The other day I was complaining to my dad about revising an essay I’ve been working on. It’s been one of those things that really shouldn’t take that long, but I have been having a hard time getting motivated and just doing the work. He laughed and reminded me of something James Michener had said about being a terrible writer but a great rewriter. Writing is rewriting, as we all know. I’m still working on that essay, but I’m also thinking about revising and teaching. This past year, I only had one new prep and taught two courses for the third time and another for the second. Next year I will again have a new prep, with my other three courses running for either the fourth or third times. What should we do as we revise courses to keep them fun and exciting for us and our students?
This is particularly on my mind because one of those classes (my Social Science Approaches to the American Past course) is getting a twist next year. For the first time, I’ll have an honors section. I’m thinking that this means I’ll be able to assign a bit more reading and more involved assignments, but I’m taking it as an opportunity to do some real revisions to my syllabus. Every time I’ve re-run a course, I’ve tweaked it of course. I’ve swapped a reading here, shifted an assignment there. When my women’s history cap dropped from fifty to thirty, I worked some more active discussion into the syllabus. The cap has gone back up to fifty for the fall, so I might have to do some more thinking about that in the coming months as I see what the actual enrollment looks like. But this time, I’m changing the topic and the title of the course in the hopes of coming to something familiar but new that will get me excited to be in this gen-ed classroom two semesters in a row.
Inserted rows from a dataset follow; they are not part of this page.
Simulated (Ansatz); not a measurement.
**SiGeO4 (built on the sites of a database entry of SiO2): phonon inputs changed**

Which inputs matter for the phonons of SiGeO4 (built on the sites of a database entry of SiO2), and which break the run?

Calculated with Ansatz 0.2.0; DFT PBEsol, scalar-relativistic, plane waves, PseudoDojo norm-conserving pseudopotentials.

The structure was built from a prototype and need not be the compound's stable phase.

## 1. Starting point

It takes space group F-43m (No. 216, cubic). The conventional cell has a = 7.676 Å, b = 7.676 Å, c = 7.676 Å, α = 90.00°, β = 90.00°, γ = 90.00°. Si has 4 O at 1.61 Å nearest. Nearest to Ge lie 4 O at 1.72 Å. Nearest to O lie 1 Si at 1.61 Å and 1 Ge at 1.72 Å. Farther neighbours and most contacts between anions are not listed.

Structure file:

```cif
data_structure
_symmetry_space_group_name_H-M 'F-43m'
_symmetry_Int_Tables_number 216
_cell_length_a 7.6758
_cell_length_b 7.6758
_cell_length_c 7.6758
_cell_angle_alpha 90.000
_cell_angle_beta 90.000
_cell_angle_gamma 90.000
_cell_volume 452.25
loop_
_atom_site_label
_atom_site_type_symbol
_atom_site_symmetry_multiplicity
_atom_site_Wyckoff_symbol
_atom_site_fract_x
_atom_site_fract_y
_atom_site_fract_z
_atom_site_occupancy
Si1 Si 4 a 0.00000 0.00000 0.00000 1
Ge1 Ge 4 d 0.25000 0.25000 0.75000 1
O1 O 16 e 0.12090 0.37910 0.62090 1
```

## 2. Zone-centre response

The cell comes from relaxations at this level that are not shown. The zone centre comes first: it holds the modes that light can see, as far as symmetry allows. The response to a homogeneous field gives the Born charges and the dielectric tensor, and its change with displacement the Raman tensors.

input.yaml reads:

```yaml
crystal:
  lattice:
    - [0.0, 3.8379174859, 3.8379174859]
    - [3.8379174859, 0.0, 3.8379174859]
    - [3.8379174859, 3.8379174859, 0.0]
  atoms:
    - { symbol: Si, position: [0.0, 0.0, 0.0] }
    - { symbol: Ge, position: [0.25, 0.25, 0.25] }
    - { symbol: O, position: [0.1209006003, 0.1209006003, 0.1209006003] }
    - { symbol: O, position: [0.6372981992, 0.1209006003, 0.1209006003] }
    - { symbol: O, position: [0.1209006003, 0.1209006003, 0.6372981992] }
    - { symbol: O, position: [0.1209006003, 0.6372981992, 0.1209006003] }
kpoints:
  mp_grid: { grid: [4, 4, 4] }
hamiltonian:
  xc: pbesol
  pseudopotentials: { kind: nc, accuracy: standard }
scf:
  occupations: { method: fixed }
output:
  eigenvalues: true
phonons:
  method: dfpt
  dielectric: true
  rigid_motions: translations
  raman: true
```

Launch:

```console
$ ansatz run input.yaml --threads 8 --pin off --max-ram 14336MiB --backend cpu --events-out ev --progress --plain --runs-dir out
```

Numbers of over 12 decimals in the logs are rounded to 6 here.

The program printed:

This spring, I realized that the second half of the semester was my favorite. This is when we started talking about history, memory, and the connections between professional historians and the general public. I decided that next time around, I’ll be building the whole class around this unit. Now, the course will be titled “Memory and American History” and I’ll be revising the syllabus accordingly.
Some of what I already do will stay on the syllabus. We will still debate whether Thomas Nast deserved to be inducted into the New Jersey Hall of Fame as a way of thinking about how we ought to remember/commemorate (or not) difficult figures from American history. We will still watch the Jamestown documentary about Jane and think about why it was important to put a name and a face to that skull, and whether it changes our understanding of colonial America. But some things will be tweaked. For example, this time when we talk about Thomas Jefferson and Sally Hemings, we will be able to spend some time with the resources from Monticello about how the site has incorporated research on the relationship into their exhibits. And of course, the hardest part of revising: some things will be cut altogether. E.H. Carr’s discussion of facts has been the anchor of the course the past three times I’ve taught it, but I will be replacing that with something more directly relevant to memory.
It will be hard to make that cut (particularly before I’m sure of what the replacement will be), but if I know to be merciless when editing my own writing, I should probably be just as merciless when editing my own teaching. A few years ago, Ben wrote about thinking about our lectures in the same way that we think about our writing and giving introductions and conclusions into every class. This summer I’ll be thinking some more about approaching my syllabi in the ways that I approach my writing, cutting what hasn’t worked to make room for the rest to expand and improve.
If you have any suggestions for readings, resources, or activities, I’d love to hear them! How do you bring public history into the classroom? How do you approach revising your syllabi to new groups of students?